2.2.1. Usability Evaluation

HCI became important in the late 1970s as part of the development of the personal computer. Work at Xerox PARC, Apple, Loughborough University, Carnegie-Mellon University and the University of California at San Diego considered how people worked with existing computer systems and how to make that interaction more efficient and easier. The development of systems like the Xerox Star and the Apple Macintosh were considerably based in the evaluation of "usability" - a slippery term, frequently equated with the notion of "user-friendliness" (i.e. the initial ease of use of a system) but more recently with something like Nielsen's (1993:26) five-dimensional definition of learnability, efficiency, memorability, errors (or lack thereof) and satisfaction.

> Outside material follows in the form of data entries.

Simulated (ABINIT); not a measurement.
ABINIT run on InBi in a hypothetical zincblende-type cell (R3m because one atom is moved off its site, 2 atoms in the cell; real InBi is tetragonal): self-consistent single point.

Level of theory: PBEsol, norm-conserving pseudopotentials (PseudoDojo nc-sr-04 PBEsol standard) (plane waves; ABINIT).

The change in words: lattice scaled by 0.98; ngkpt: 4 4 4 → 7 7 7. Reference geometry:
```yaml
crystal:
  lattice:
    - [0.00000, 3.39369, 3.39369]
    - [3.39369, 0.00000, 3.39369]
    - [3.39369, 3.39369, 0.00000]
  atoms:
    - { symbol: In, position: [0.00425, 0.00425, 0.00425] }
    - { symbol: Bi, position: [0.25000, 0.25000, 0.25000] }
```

The bulk of early HCI designers and especially evaluators were cognitive psychologists. Cognitive models like GOMS (Card et al, 1983) were very influential, as were laboratory experiments such as those conducted in the formative evaluation of the Xerox Star's interface (Bewley et al., 1983). The link between laboratory experiments and user evaluation was quite explicit, and is seen in the editorial comment in a set of readings from the 1980s, which talks of "carrying out one's own evaluation experiments" (Preece and Keller, 1990:325).

That there has been a change from this position is due to four factors: the coming into HCI of researchers from other disciplines than cognitive psychology (notably social psychology and sociology) with different methods; the mid-1980s critique of cognitive psychology and its related discipline of artificial intelligence by philosophically and sociologically-informed writers such as Winograd and Flores (1986) and Suchman (1987); a pragmatic sense by various writers, notably Neilsen (1993) that full-scale evaluation of usability is too complicated in many cases, so that 'discount' methods are useful instead; and finally the focus on user participatory in the design and evaluation process (Greenbaum and Kyng, 1991) has changed the relationship between user and evaluator.

These trends lead to an enormous number of different methods in regular use for the evaluation of usability. They are well reviewed in much greater detail by Crellin et al (1990), Preece et al (1994), Dix et al (1993) and Holyer (1993). We might see three main kinds of usability evaluation - expert, empirical and contextual. Broadly speaking, the last two correspond to the quantitative and qualitative methods of programme evaluation; the first is specific to HCI.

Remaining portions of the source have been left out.